A structured set of objections, weighed in public.

Desk editor's note, referee report, simulated authors' rebuttal, and a circularity audit. Tearing a paper down is the easy half of reading it; the pith above is the substance, this is the friction.

Referee Report

2 major / 1 minor

Summary. The manuscript introduces a forcing-informed (FI) resolvent analysis framework for statistically stationary self-sustained unsteady flows. It estimates bases for the input subspace (spanned by forcing snapshots) and output subspace from simulation data to construct an informed resolvent operator that incorporates the spatiotemporal structure of nonlinear terms acting as exogenous forcing. The extracted FI response and forcing modes are expressed via these bases, with the singular values asserted to equal actual output amplitudes, ensuring consistency with the self-sustained fields. A fully data-driven variant constructs the linear operator from the same snapshots; the framework is validated on the Stuart-Landau oscillator, 2D cylinder wake, and 3D transitional boundary layer, and includes a nonlinear energy transfer map based on time-averaged energy balance.

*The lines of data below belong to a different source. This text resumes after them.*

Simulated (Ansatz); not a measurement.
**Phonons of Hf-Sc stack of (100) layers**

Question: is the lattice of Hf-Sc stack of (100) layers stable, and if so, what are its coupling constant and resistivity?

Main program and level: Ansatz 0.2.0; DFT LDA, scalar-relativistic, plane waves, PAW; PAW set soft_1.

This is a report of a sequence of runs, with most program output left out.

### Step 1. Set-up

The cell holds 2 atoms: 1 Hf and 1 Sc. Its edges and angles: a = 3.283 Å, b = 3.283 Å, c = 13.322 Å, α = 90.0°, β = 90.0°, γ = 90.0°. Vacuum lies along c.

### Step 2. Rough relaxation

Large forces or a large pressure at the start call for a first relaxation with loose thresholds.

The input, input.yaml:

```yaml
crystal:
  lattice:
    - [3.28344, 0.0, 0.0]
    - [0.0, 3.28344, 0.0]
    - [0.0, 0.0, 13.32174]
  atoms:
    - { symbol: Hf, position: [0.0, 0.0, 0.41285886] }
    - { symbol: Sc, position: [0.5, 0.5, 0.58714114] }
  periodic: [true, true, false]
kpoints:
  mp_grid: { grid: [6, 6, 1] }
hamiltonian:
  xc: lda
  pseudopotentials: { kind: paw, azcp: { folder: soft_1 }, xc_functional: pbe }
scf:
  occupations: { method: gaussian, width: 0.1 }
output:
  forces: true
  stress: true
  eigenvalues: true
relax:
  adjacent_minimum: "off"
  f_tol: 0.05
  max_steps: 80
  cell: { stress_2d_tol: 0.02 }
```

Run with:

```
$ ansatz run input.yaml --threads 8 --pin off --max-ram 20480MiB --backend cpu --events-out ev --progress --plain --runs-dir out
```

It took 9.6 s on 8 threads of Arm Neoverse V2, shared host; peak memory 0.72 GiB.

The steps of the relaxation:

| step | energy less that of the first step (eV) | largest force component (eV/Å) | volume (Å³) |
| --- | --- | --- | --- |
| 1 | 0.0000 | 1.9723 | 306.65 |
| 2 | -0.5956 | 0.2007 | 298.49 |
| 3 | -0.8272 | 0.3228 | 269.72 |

Significance. If the consistency properties and validation hold under scrutiny, the approach could provide a practical route to extract input-output relations and physical insight into nonlinear self-sustaining mechanisms where standard mean-flow resolvent analysis is insufficient. The multi-case demonstration and the energy-transfer map are potentially useful contributions if the data-dependence issues are resolved.

major comments (2)
  1. [Abstract and method description] The central consistency claim (singular values equal actual output amplitudes; modes consistent with self-sustained fields) rests on the estimated input/output subspace bases from finite snapshots accurately spanning the relevant nonlinear forcing structures. The abstract and method description do not quantify truncation or sampling error in these bases, nor demonstrate that the projected operator preserves the true energy balance between linear amplification and nonlinear forcing.
  2. [Validation cases and fully data-driven variant] In the fully data-driven variant (linear operator also built from the same forcing snapshots), subspace estimation errors propagate simultaneously into the operator and the forcing representation. This compounds the risk that the reported gains and modes are artifacts of the shared data rather than robust identifications; explicit robustness checks (e.g., convergence with snapshot count or cross-validation) are required.
minor comments (1)
  1. Notation for the estimated bases, projection operators, and how the FI resolvent is assembled should be made fully explicit (including any regularization or truncation thresholds) to allow independent reproduction.

Simulated Author's Rebuttal

2 responses · 0 unresolved

We thank the referee for their thoughtful and constructive report. We address each major comment below, indicating planned revisions to strengthen the manuscript.

read point-by-point responses
  1. Referee: [Abstract and method description] The central consistency claim (singular values equal actual output amplitudes; modes consistent with self-sustained fields) rests on the estimated input/output subspace bases from finite snapshots accurately spanning the relevant nonlinear forcing structures. The abstract and method description do not quantify truncation or sampling error in these bases, nor demonstrate that the projected operator preserves the true energy balance between linear amplification and nonlinear forcing.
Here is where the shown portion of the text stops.